Sub-Saharan Africa Summary
Women journalists in Cameroonian companies surveyed are marginalized in terms of both their low participation and by the terms by which they are employed. The second of these indicates that men hold most of the full-time regular jobs in these companies. Because of higher overall participation, men also hold most of the jobs by all other terms of employment.
Women in journalism do show more of an advantage in pay scales, which suggest that they may be paid similar to or even higher than men in some newsroom jobs. The small number of companies surveyed make this finding a tentative one.
The companies surveyed show little inclination to adopt policies that would advance women in the profession.
In terms of ratios of men to women, there is a pervasive pattern of women’s under-representation across the region. In only one nation surveyed – Puerto Rico – did women journalists slightly outnumber men. By contrast, men outnumbered women by 2:1 in 5 nations – Argentina, Chile, Costa Rica, Dominican Republic and Ecuador. The ratios of men to women were more moderate in Canada, United States and Venezuela.

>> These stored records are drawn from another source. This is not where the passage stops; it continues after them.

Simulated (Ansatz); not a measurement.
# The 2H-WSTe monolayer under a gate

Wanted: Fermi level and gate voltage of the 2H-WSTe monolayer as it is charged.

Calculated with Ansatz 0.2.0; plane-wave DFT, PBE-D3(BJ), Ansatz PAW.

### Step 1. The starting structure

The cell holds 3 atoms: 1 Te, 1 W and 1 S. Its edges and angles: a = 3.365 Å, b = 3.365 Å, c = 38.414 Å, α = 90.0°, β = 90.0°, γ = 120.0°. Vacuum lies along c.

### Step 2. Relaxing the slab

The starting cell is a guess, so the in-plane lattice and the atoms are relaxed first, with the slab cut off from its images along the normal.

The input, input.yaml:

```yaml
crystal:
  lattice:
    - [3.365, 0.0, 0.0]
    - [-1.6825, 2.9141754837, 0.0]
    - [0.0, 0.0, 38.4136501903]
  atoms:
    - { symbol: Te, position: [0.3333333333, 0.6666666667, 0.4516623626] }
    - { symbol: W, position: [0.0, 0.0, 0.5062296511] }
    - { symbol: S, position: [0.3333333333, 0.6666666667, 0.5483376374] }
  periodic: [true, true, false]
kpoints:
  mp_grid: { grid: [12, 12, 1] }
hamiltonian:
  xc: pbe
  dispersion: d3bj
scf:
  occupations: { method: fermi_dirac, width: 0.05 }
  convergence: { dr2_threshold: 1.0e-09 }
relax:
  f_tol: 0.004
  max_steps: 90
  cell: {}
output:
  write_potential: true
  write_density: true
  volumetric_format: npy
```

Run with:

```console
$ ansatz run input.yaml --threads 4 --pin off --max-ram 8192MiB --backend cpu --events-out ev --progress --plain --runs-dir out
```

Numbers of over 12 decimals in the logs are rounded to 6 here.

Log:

Four distinct patterns emerge along gender lines in relation to women’s status in newsrooms of the Americas surveyed. First is women’s general under-representation across occupational levels of the newsroom. Peruvian companies, where men outnumber women by more than 2:1, was one example of this pattern of under-representation.
The second pattern along gender lines was that of a glass ceiling: the presence of a specific occupational level serving as an invisible barrier beyond which women advanced in only small numbers. Glass ceilings were especially noticeable in Canada, Dominican Republic, Jamaica, Puerto Rico and United States.
The third pattern in women’s status along gender lines was that of moderate access to most or even all occupational levels of newsrooms. In this pattern, women may be fewer than men in the workforce overall, but they had achieved relatively even access to jobs in their companies. Costa Rica and Venezuela were examples of this pattern.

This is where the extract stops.